SocGén goes all in: Gold back at $5,000 by the end of the year?

Published: Jun 24, 2026 09:51

June 22, 2026

The price of gold is under noticeable pressure following the U.S. Federal Reserve’s most recent interest rate meeting. Although the Federal Reserve left its benchmark interest rate unchanged at a range of 3.50 to 3.75 percent, Fed Chairman Kevin Warsh signaled a possible rate hike by the end of the year. This hawkish stance and the clear focus on price stability are driving bond yields higher, which increases the opportunity cost of the interest-free precious metal. As a result, market expectations have grown that the key support level of $4,000 per ounce will be tested in the near future.

Weak Gold Price: Société Générale Makes Massive Increase

While many market participants are reacting nervously to this development, Société Générale views the current pullback as an attractive buying opportunity. The major French bank is significantly increasing the gold allocation in its multi-asset portfolio for the third quarter from 7 to 10 percent. Accompanied by a broader increase in industrial metals and energy, the bank’s total commodity exposure climbs to a historic record of 20 percent. The strategists are already forecasting a noticeable recovery for the fourth quarter and expect the precious metal to reach the $5,000 mark by the second quarter of 2027.

Why Structural Risks Support the Gold Price in the Long Term

The bank’s confidence stems primarily from doubts about the continued stringency of U.S. monetary policy. The experts assume that the Fed will ultimately not implement the interest rate hikes it has signaled. Instead, the central bank could adapt to an environment of higher growth and persistent inflation. However, should central banks actually fall behind in the fight against inflation, a robust hedge against inflation—such as gold—will become indispensable.

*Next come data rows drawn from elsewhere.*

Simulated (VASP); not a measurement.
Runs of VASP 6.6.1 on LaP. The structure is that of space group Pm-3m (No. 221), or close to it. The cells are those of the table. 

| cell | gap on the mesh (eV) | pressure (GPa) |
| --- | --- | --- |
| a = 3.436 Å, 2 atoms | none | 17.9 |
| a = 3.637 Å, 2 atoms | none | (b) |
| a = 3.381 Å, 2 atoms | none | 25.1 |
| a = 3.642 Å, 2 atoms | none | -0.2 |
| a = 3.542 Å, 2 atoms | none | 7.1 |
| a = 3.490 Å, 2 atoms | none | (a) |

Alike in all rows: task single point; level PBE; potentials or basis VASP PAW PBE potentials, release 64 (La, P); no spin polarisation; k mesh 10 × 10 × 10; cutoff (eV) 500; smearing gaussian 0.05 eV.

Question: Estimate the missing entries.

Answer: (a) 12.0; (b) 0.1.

Furthermore, analysts note that international central banks are likely to continue acting as active buyers in the wake of global de-dollarization, offsetting any potential reluctance on the part of private investors. In light of spiraling government debt and increasing geopolitical fragmentation, Société Générale is fully committed to real assets. Consequently, the bank is no longer holding any liquidity in the current quarter but is instead investing more heavily in stocks and inflation-protected bonds in parallel with its gold buildup.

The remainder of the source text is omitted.